Day two of Procigar started at Casa de Campo and ended in Santiago. It’s the longest day of the week and one that is a series of highs and lows—or perhaps—highs, then lows, then highs.
It started with checking out of Casa de Campo, which goes pretty smoothly considering the size of the group and the relatively early start. After that, it was time to head to Tabacalera de García, the largest cigar factory in the world, best known as the primary home of Altadis U.S.A.
Tabacalera de García is a different kind of cigar factory as it’s really a cigar factory, with emphasis on the latter. This is not the place for artisanal, small batch production. Rather, this is a testament to human engineering, at least in the category of rolling up dry leaves.
The factory also holds the distinction of being the most featured factory on this site as we’ve now visited it for four consecutive years. That admittedly makes the coverage a bit more challenging, so if you want to read more about the factory, you can read our coverage from past years:
One of my favorite features of the tour at Tabacalera de García is seeing the sign outside that documents the number of accidents for the year. This is something the workers pass by each and every time they enter the factory, which seems somewhat odd.
The tour was largely the same, though it started with one notable difference: our shoes. Tabacalera de García is owned by a huge multinational corporation—Imperial Brands, plc—because of that and the various compliance policies at the factory, there are some unique safety measures in place. One of them is that all guests must be in steel-toe boots.
We were told that there are a couple of potential risks, such as the large crates of tobacco being moved or a cigar mold falling on someone’s foot, both of which sounded painful. As such, Tabacalera de García provided boots to everyone attending, which meant it looked like a bowling alley’s worst nightmare.
Once boots were put on, we watched a movie and then started the tour, which followed the same pattern as in years past.
Above is a worker wetting and then shaking wrapper leaves. This is to allow them to be placed on a cigar without breaking. Interestingly, our pictures from prior years seem to suggest that workers used to wear masks for this process.
Above is what is referred to as a “hand of tobacco.” It’s various leaves tied together at the bottom of the leaves.
One thing you are unlikely to see in smaller factories is a Workday station. This is an HR tool that allows for workers to keep track of their vacation days, salary and other basic info. Workday has an app that is used by the factory’s office staff, these stands are designed for those workers who don’t have phones or just want to be able to view the info quicker.

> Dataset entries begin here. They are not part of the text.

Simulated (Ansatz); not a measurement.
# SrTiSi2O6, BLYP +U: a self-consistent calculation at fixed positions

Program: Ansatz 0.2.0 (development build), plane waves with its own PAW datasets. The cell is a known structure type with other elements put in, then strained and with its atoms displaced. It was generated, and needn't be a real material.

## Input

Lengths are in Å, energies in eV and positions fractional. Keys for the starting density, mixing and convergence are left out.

Another thing that is rarity is the safety vests. These are only worn by a fraction of the workers—from what I could tell those responsible for moving very big items—but is an overlooked aspect in the grand scheme of TDG.
For the last couple years there has been a prototype factory within Tabacalera de García. This is laid out differently than the rest of the factory and we are told is being used to test potential updates to the floorplan. This year that area included these new massive pressing stations which had hundreds of molds inside of them, something completely different than any other factory I’ve been to.
A supervisor sat perpendicular to a long rolling table that contained dozens of pairs.
I wish that sign said something along the lines of not riding the hand trucks. Unfortunately, it’s telling workers they aren’t allowed to congregate in the area.
After the tour—which once again included much more which you can read about in the links above—we went back to Casa de Campo for a brief lunch. The worst part of Casa de Campo is leaving and it’s particularly tough when you then have to make the 4+ hour drive to Santiago.
A handful of media members—Lisa and Thor Nielsen of Cigar Press, Cigar Journal’s Katja Gnann, Jamilet Calviño of Cigar Snob and Tobacco Business Magazine’s Stephen Ross—opted to hire a driver to make the journey from Casa de Campo to Santiago. Procigar has large buses that make the journey, but we wanted to arrive a bit earlier.
We indeed got to Santiago much earlier in the bus which made the remainder of Tuesday night a lot easier. I got a bit of work done before heading outside to the pool for the annual cocktail hour, which consisted of a couple cigars, some conversation and a lot of Presidente.
For those wondering, tomorrow I’ll be at La Flor Dominicana for its tour, which has probably become the most popular tour of Procigar.
Disclosure: Procigar paid for my registration, which includes lodging and meals.